Gardening advice: Tips on how to protect tender exotic plants during winter months
If you've a tropical garden, your jungle plants will need some help surviving the cold winter. We look at five tender plants and how to save them
IF YOU'VE planted exotics in your garden to create that holiday feel, it's now time to cosy them up as summer fades, to help them survive winter.
1. Banana (Musa): Before frost has arrived, cut away the leaves and place a wide circle of chicken wire around the stems. Fill the inside of the circle with dry straw, going from the wire right to the stem and firming it around and down, so the insulation remains in place. Place horticultural fleece across the top of the straw to further protect the plant during the winter, but still allow air circulation. When winter is over and the danger of frost has passed, remove the lagging and tidy up your plant.
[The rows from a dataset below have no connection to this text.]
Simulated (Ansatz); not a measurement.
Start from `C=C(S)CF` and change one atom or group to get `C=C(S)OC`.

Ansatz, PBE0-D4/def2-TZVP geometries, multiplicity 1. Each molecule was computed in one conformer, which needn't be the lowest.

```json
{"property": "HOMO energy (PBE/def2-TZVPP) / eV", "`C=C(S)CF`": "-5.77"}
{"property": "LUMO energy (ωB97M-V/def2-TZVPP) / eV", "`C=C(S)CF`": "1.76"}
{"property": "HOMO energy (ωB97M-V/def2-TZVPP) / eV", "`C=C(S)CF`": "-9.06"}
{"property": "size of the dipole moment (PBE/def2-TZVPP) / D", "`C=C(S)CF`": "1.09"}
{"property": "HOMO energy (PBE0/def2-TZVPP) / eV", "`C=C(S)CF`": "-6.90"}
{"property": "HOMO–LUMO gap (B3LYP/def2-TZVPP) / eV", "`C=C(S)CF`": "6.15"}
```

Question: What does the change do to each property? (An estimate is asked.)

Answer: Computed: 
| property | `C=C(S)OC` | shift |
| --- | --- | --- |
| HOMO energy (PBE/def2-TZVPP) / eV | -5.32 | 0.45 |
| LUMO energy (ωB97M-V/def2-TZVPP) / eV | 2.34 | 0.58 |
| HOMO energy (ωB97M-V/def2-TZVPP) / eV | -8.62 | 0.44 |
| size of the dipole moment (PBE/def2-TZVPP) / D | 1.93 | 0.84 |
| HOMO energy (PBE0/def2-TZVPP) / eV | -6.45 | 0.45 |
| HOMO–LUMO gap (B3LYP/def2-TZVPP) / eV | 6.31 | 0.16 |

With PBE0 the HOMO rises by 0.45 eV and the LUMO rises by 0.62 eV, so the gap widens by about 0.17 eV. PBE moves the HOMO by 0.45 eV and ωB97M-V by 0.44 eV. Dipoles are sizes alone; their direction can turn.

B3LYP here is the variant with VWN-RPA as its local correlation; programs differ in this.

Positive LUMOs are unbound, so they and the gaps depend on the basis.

2. Ginger lily: These aromatic showstoppers will flower into the autumn, but once their leaves are caught by frost, cut them back to around 5cm (2in) above ground level and cover the crowns with a thick dry mulch. For extra protection, you could cover the mulch with horticultural fleece, then lift that off in spring when the weather begins to get warmer and new growth starts to appear.
3. Tree fern (Dicksonia Antarctica): In late autumn, tie up the fronds emerging from the thick trunks and erect a circular tube of chicken wire around the trunk, leaving around a foot between fern and wire, tying the circle together with cable ties. Then fill the tube with straw, insulating the trunk. If you anticipate a cold winter, cut off the exposed leaves and cover the straw with horticultural fleece or a hessian sack.
4. Cordyline: Cordyline australis is made of strong stuff and even if you have a harsh winter, it should regenerate. But the variegated and purple types are more tender. When cooler weather comes, you need to tie up the leaves together in a point, which stops any snow or frost reaching the crown. If your plant is in a container, place the pot on feet or bricks so water will seep straight through and not remain cold and wet on the roots. Wrap the tied leaves in horticultural fleece and move pots to a frost-free greenhouse over the winter.